I’ve been married into the Srirangam clan for eight years now , but this was the first year I visited my “pukkagam”, on the occasion of Vaikunta Ekadesi, the most important of all spiritual practices of our sect and in particular, of Srirangam.
The trip was almost not to be. The tickets were bought a few months earlier, the kid had worked herself into frenzy, and I was looking forward to a break from routine. But the day before departure, dude was assigned to co-chair a conference at work, the kid’s milk tooth, hanging by a thread, not only refused to fall off, but throbbed enough for the kid not open her mouth, an event unheard of, from the moment she had lisped her first “appa” at one. My neck was all bunched up thanks to bad pillows, the heavens threatened to open up a deluge and in general, life was not conducive to travel at that point. But by evening, three of the four problems were solved - the dentist extracted the offending incisor, ibuprofen dullened the nerves, and the skies, although still dark, exhibited restraint. So, leaving dude to his fate, the kid and I packed our bags and set on our first sojourn together, alone.

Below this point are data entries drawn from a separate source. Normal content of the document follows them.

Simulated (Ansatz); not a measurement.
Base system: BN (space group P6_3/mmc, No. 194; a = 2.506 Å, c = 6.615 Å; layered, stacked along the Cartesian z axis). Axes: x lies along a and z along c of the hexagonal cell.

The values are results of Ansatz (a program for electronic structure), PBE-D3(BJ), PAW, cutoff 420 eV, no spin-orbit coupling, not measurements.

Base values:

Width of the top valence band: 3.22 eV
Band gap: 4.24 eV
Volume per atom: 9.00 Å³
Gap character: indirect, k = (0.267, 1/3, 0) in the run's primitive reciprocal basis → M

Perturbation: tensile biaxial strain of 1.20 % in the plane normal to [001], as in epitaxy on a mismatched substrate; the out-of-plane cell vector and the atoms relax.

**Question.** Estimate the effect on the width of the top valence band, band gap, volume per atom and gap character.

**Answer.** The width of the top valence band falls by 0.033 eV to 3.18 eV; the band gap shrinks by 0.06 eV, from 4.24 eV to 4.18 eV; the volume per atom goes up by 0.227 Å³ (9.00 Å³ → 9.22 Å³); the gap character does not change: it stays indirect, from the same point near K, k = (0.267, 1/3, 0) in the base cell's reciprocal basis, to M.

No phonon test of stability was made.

It never fails. On school day mornings, I have to pry open the kid’s eyes with surgical tools to wake her. Yet, every single day at Sriragam, the kid was up before the sun. Someone needs to study this phenomenon scientifically and formulate a law or something.
Srirangam was crowded, as expected. On the first day, we visited the temple, and after paying an obscene fee to escape the queue that would take hours to reach the destination, set eyes on the reclining 6-ft tall (long?) deity, who, as convention goes, was attired in a dress made of pearls. The “urchava moorthi” (henceforth refered to as “Rangu”) was dressed as “Mohini”, which wasn’t as exotic as I had imagined it to be. My m-i-l agrees that this year’s “Mohini Alankaram” was less impressive than usual.
Pearl-decked Ranganthar (picture from here)
The second day was Vaikunta Ekadeshi. Conventionally, people stay up all night at the temple praying, and before dawn, follow the deity across the threshold of Vaikunta Vasal (“gates of heaven”). We skipped it because it involves being jostled in crowd at dead of night. But at dawn, we saw Rangu in his “Rathnangi” (clothes made of precious stones – diamonds, rubies, emeralds, pearls etc.) being borne on a palanquin, flanked by the Alwars, up and down the sandy ground, sometime steady, sometimes with a lilting walk called “Vaiyali”
I was brought up in the other Sri Vaishnavaite bastion - Triplicane. Growing up watching Lord Parthasarathy (“Pachu”) through all his urchavams, one fact struck me as very weird about Srirangam. Pachu never leaves his abode without his consorts (ubaya naachiyaar), while Rangu is always alone, his consort in Her own sanctum, never to join the Lord in his sojourns. But I guess it is all these cultural differences that add colour to the show.
Pachu with his consorts
The next day of our stay was “Dwadashi”. The more pious Srivaishnavaites fast all day on Ekadeshi (some don’t even sip water), and on Dwadashi, consume a feast at dawn. The food comprises specific dishes – gooseberry, agathi-keerai (a form of spinach), aviyal (a mixed vegetable stew) and so on, a healthy, yet delicious combination that is supposed to cleanse the system. While we didn’t observe the fast, we chose to enjoy the feast and that too, at the temple. So we were up at 6.30 AM at the temple, seated before a big plantain leaf, over which was served the feast. I have never imagined that I could eat a full four-course meal at 6.30 in the morning, but eat, I did, with not a morsel left on the leaf at the end.
There is another, less known but lovely temple in Sriragam – the Kattazagiya Singar temple. The Lion God with his consort in his lap is an imposing sight. There was a cute practice I noticed. All deities are covered with woolen caps and bankets in the evenings and early mornings. Narasimhar was wrapped in red woolen shawl and cap and looked like a cross between the Disney’s beast and Santa Claus. It was apt, given the season and my own perception of Narasimhar as the bestower.
The kid, with her “archeologist” aspirations, nagged grandfather until he took her to Rock Fort, where she took pictures of the thousand year old Pallava sculptures, paintings and inscriptions with plans to study and understand them. If she holds on to her aspirations, I suspect she’ll find much success in her chosen profession.
Sculpture at Rock Fort, clicked by kid
Inscriptions at Rock Fort, clicked by kid
Painting at Rock Fort, clicked by kid
The trip was a blessing for me. Not only for the mortal break it offered from routine (the kid was entertained, fed and cleaned by the many doting grandparents and grand uncles & aunts), but also for the spiritual experience. In the humdrum of daily existence, I ignore the spiritual part of me, and a break like this, once a year, makes me dip into it and rejuvenates me for the rest of the time spent enjoying my duties – a small bhakthi yogam to energise the karma yogam, if I may be arrogant enough to believe that THAT is what I am doing.